Vacations have always been a prominent source of my most treasured childhood memories. More often than not, I remember the little details more than the destinations. I don’t remember many of the cities we visited, the events we attended, or the sights we saw. But I remember dining on ham sandwiches from an old Coleman cooler in a hotel room. And I remember playing cards with my family in the front half of a two-room, blue tent during a rainstorm. And I remember singing with my siblings in the back seat of the wood-paneled station wagon. Vacations were a celebration of family.
But about a decade ago, my mom mentioned her desire for our entire family to visit Maine together. Thus began the logistical planning of getting 11 of us from Indiana to Maine. But those plans were soon halted by my brother’s deployment to Bosnia. Fast forward a year or two, and the planning began anew with his return home. But alas, deployment waved its ugly flag a second time, and off he went to Afghanistan, and our vacation itinerary took a backseat yet again.
This time, Michael didn’t make it home. And the Maine thing didn’t happen. And as much as we wanted to go, planning a trip without him felt somehow traitorous. How could we pick up where we left off, as though nothing had changed, when absolutely nothing would ever be the same again?
Last year was our sixth year without him, and I began to feel this pull that I can’t explain. I felt compelled to head east as fast as I could. By this time, we’d added two kids to the mix, along with assorted sports schedules and summer activity constraints. I won’t bore you with the details, but the short-cut version is this: six of us just returned from Maine!
To say that the trip was healing would be a significant understatement, and I’m not sure that I can adequately explain why, but I’ll try.
For starters, the home we rented in that tiny town on the bay proudly boasted an American flag on the wall of the family room, along with the nautical version of a red, white and denim décor. I can raise my own flag any day, but there’s something about having another do it that is comforting.
Just outside of town, we found ourselves ushered to the shore along the “Gold Star Memorial Highway.” I don’t know that a road by any other name would have been as appropriate. And then one night, as we were sitting on the porch, we heard the distinct tones of a bagpipe, playing its woeful song. I don’t know where it was coming from, but it reminded me of the bagpipes from Michael’s funeral.

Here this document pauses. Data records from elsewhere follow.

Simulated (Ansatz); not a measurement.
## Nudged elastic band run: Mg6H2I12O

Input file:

On July 4th, we watched fireworks flare above the bay, highlighting the American flags hoisted on the ships below. And then one night, we were exploring the rocky shore when an old fire truck arrived and parked alongside the road. Before the night was over, we’d swapped tales with the owner, who had purchased the truck just because he’d always wanted one. He took us for a ride around the point, letting the siren scream for the children we passed. This was significant… because my brother was a firefighter.
The list goes on. Perhaps we were just ready to embrace this opportunity after all these years. Or maybe we were looking for ways to connect with each other and with Michael’s memory. Whatever the reason, I am feeling abundantly blessed at the moment. The Maine thing for me was cathartic…a hug from heaven. If you’re wondering whether you should resume anything you’ve put aside, I think the main thing for you is… to do it when (and if) it feels right to you.